Organize your data lake using Lighthouse

Published in

datamindedbe

4 min readOct 31, 2019

Lighthouse is an open source library (using Apache Spark and Scala) that we developed at Data Minded, with the aim of providing a way to organize your data lake and your spark jobs in an extendable and modular format. Like every library, this is going to be opinionated. We have found that this way works for us. If it works for you as well, even better!

In the diagram above, data is coming from any external system(s), going to the Ingestion pipeline, and it ends up in long term storage such as AWS S3. The raw data is then further processed as per project requirements. Such project specific data will also end up in long term storage. What is not shown in this diagram, is that ultimately the project specific data will get exported for actual use e.g. to a database backing a web app. Of course this is a very simplified situation, for a more detailed overview check out the Lighthouse Concepts.

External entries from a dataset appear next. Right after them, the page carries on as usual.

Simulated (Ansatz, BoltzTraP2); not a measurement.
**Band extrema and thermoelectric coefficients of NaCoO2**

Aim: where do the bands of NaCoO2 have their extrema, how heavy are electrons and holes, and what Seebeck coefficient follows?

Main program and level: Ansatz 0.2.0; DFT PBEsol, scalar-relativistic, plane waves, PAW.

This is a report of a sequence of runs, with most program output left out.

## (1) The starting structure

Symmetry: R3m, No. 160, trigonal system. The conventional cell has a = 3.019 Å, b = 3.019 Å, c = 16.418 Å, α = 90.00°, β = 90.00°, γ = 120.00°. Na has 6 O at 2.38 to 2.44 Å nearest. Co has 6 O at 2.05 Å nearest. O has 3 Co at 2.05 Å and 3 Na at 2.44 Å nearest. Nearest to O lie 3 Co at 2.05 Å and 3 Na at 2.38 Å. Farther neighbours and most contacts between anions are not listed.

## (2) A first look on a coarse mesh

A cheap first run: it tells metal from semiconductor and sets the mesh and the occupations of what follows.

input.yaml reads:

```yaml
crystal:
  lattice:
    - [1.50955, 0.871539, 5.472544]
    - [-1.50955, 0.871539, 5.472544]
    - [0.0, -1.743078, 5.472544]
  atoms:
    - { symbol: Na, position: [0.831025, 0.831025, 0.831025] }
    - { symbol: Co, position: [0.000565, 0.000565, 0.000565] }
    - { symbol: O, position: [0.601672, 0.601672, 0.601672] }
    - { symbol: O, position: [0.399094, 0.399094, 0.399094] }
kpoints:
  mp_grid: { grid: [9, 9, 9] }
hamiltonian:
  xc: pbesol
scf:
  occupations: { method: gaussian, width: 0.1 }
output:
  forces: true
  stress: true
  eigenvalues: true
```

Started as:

Lighthouse is concerned with the “spark jobs” part of the diagram. It eases the problems of:

environment management
data source identification and specification

In the following, we will take a deep dive into the library by exploring the little example project we have created.

Project structure

Depending on project size and number or projects, different levels of separation are necessary. For our small example, it will suffice to separate the classes related to the data lake, the pipelines and the case classes. Once the data lake grows, one can make another module containing only the data lake definition and the case classes. This way other projects can easily import those definitions, and use the same raw data for other purposes. The degree of code separation is always a popular discussion topic, where we often lean towards the mono-repo approach, however, that is not the point of this post.

Data lake definition

Environment definition

Even the smallest data pipelines should have a “development playground”, where development of the data pipelines will take place. This is often filled with test data, which means different things in different situations. It can be just a sample of the production data, synthetic data, data from test devices etc. What is important, is that the test data should be representative of the production data. The production environment is the “real” data, often feeding some reporting dashboards or user-facing systems.

It should be easy to specify which environment is targeted. In our case that means specifying the location of input and output files; e.g. have different S3 buckets for test and prod. At one point, one needs to hard-code such things, and we found that the best way of doing this is by defining an abstract class defining all the necessary variables for your environment (bucket names in AWS, storage container names in Azure, SQL connection strings, etc). One then makes concrete classes for each environment.

Defining the data

To get started, we suggest using the TypedDataLink class of Lighthouse. It is a thin wrapper/decorator around the regular DataLinks, but it comes with type-safe read and write methods. A quick example:

val myData = new TypedDataLink[CaseClassTwo](
    new FileSystemDataLink("path/to/data", Parquet)
  )

Here, CaseClassTwo is the type associated with the DataLink. A call to readTyped() will return a Dataset[CaseClassTwo] . Similarly, a call to writeTyped() will expect an argument of type Dataset[CaseClassTwo] .

Setting up the data lake

One can define the data lake by extending the Datalake class from Lighthouse. The class is constructed by calling the apply method of the companion object.

Our Datalake class contains a simple object hierarchy which organizes the different data sources (TypedDataLinks in our case) according to the different areas, e.g. raw, clean, project.

Writing jobs

Once we have the datalake defined, the jobs just need to construct the Datalake object, and have easy access to the data sources defined. The job parses the arguments, and passes the LighthouseConfiguration to the datalake constructor.

The job expects 2 arguments:

--environment or -e , this value will be passed to the TypedCompanyDataLake constructor. Make sure it’s an exact match.
--date or -d , this is the date for which the data will be read, in YYYY-MM-DD format.

The final spark-submit call would look something like:

spark-submit --class com.companyname.jobs.ProjectJob <path_to_jar_file> --environment <env> --date <date>

Conclusions

As we have seen, Lighthouse is a simple library to organize small- and mid-size datalakes. It provides an easy and simple way of accessing the data and managing environments. It also provides a small testing library, but that will be for another post!